Thanks to this morning's Denver Post, I'm a new woman. I learned I'm not a Baby Boomer - as I've thought for years - but a Gen X'er.
I'm not sure how the Post came up with the division of years that determine who gets what label: Gen Y spans just 15 years, Gen X 20, the Baby Boomers 19 and the Greatest Generation a whopping 33.
But I'm taking them at their word. Because under their definition, I'm a lot younger this morning than I was last night, when I thought that my birth in 1964 defined me as a Baby Boomer. The LAST year of the Baby Boomers, but one of them nonetheless. Happily, the Post story identifies people born between 1961 and 1981 as members of Gen-X.
I always resented the Baby Boomer label. After all, the leading wave of this massive generation is at the age of retirement. And while a part of me wishes I'd been around for the sexual revolution, hung out in San Francisco, maybe even worn a few flowers in my hair, I was a mere babe then and missed it all. If you're going to have the label, shouldn't you get to have the groovy memories, too?
Armed with this morning's happy news, my step is decidedly lighter. And I'm pretty sure my crow's feet are softer, most likely because the tension of being considered a Baby Boomer is gone. Sure in this new knowledge, my whole face has relaxed.

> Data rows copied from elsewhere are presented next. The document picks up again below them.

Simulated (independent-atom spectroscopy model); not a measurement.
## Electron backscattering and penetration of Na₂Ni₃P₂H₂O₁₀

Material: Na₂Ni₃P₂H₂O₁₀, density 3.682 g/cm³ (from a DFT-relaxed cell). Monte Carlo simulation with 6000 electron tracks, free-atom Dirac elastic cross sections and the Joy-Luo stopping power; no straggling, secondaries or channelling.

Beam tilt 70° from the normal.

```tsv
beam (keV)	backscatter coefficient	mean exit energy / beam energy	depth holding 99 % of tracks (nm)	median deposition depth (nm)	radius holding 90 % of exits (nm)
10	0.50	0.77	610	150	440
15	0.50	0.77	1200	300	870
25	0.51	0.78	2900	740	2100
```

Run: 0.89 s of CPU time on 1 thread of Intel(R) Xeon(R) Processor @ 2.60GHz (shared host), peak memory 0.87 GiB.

In celebrating the news today, I blew by my Van Morrison CD and went for Linkin Park, flipping through CDs with dexterous fingers blessedly free from arthritis. As of this morning, I know for sure the ache I sometimes feel there is carpal tunnel syndrome - the modern-day fallout from all that time spent IM'ing and Facebooking.
And happy day: I am now a member of the same generation as my 39-year-old boyfriend. Until today, I feared that since I'd reached back six years to find him, I might be considered by some a cougar - a term even more abhorrent to my ears than Baby Boomer. Not only is that no longer likely, our shared age category means we have one more thing in common. Oh, the things we can talk about!
The Baby Boomers, according to the Post's article, are defined by women's lib and the Beatles. Gen-X by video games and MTV. So what if the only video game I play really well is PacMan. Or that I remember the original, very wee Michael Jackson and all the words to the J-5's "2-4-6-8."
And so what if the Blockbuster clerk's face went blank last weekend when I told him his laugh reminded me of Horseshack on "Welcome Back, Kotter." Just as well because I realized too late it wasn't exactly a compliment.
I suppose I should be ashamed of my desire to distance myself from the Boomers. Not only was I one of them yesterday, but some of my best friends are still there. Rather, I should celebrate the fact that I'm on the fence, a lucky hodge-podge of both. Old enough to offer the Gen-X'ers sage advice, young enough to stand tall beside them in Tree Pose.
Now if you'll excuse me, all this thinking and writing and getting a new lease on life has me a little wrung out. I'm going to set my iPhone to vibrate, slip off my Skechers and stretch out on my platform bed. Then, I'll put on the Carpenter's Greatest Hits, unwind with a few sips of Ovaltine and take me a little nap.